Sikhism is founded on principles of Sarbat da bhalla - working towards the "common good of all". For Sikhs, this means reaching out to serve and uplift all of humanity as an expression or devotion to the Creator. Many other Sikh institutes, such as Guru-ka-Langar, Kirtan, Paath, etc., depend on the performance of Seva by many in the congregation. So the principles of Seva underpin many Sikh values - such is the importance given to Seva in Sikhism.
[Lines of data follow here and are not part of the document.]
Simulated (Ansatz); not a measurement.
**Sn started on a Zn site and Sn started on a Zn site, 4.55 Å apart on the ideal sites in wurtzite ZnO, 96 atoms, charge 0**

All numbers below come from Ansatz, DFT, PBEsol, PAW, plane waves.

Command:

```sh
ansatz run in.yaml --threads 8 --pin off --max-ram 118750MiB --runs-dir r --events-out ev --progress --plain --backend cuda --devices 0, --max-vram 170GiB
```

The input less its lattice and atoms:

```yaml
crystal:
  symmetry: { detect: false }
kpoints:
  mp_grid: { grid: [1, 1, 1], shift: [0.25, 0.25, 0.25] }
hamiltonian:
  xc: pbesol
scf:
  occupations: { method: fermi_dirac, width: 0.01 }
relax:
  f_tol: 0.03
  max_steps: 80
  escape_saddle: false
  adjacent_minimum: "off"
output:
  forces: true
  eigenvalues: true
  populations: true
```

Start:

Many examples of sewa can be given. The following are the more well known examples of community service preformed without distinction as advocated by the Guru Granth Sahib:
- 1. Bhai Kanhaiya (1648-1718), was a Sikh of Guru Tegh Bahadur and was the founder of the Sevapanthi or Addanshahi sect of the Sikhs. His special mission was selfless service of humanity with no distinction of nationality, caste or creed. During the frequent sallies and skirmishes between the Sikhs and the enemy, Bhai Kanhaiya was often seen carrying a mashak (a sort of pouch made of goat's skin that was used to carry water from one place to another), to serve water to anyone who was thirsty. He took upon the task of quenching the thirst of the wounded soldiers in the battle of Anandpur Sahib in 1704. He did this sewa with love and affection without any discrimination between the Guru's Sikh soldiers and the Mughal armies' soldiers.
- 2. Pingalwara was the name given to a humble house for the destitute in Amritsar in northern Indian state of Punjab. In the early 1900's, it was an original idea of the founder, Bhagat Puran Singh to catered for the people of all backgrounds without discrimination, who had been rejected by society. It was an ad-hoc facility for the disabled; the mentally ill; the dispossessed; generally for people who were no longer accepted by anyone in society. Bhagat Puran Singh built this institute literally single-handed with the ideals of his mother as his driving force; the message of Gurbani as a beckon and the generosity of the Punjabi society as his safety net and hunting ground.
- 3. The Langar or free kitchen was started by the first Sikh Guru, Guru Nanak Dev Ji. It is designed to uphold the principle of equality between all people of the world regardless of religion, caste, colour, creed, age, gender or social status. In addition to the ideals of equality, the tradition of Langar expresses the ethics of sharing, community, inclusiveness and oneness of all humankind. "..the Light of God is in all hearts." (sggs 282). For the first time in history, Guruji designed an institution in which all people would sit on the floor together, as equals, to eat the same simple food. It is here that all people high or low, rich or poor, male or female, all sit in the same pangat (literally "row" or "line") to share and enjoy the food together.
- 5. Housing projects and Shelters: SIKLIGAR HOUSING PROJECT
- 6. Schooling and education Nishkam Puran Institute, Kericho, Kenya
What is the role of Sewa in Sikhism?Edit
The Gurus mentioned the performance of selfless service on the part of a disciple as the first step in Sikhism. By doing service of various kinds without payment or any expectation of reward, one acts as a Sewak, or Sewadar. From this may spring humility and the consequent elimination of one's ego in this way, God's "Name" can best enter a humbled mind.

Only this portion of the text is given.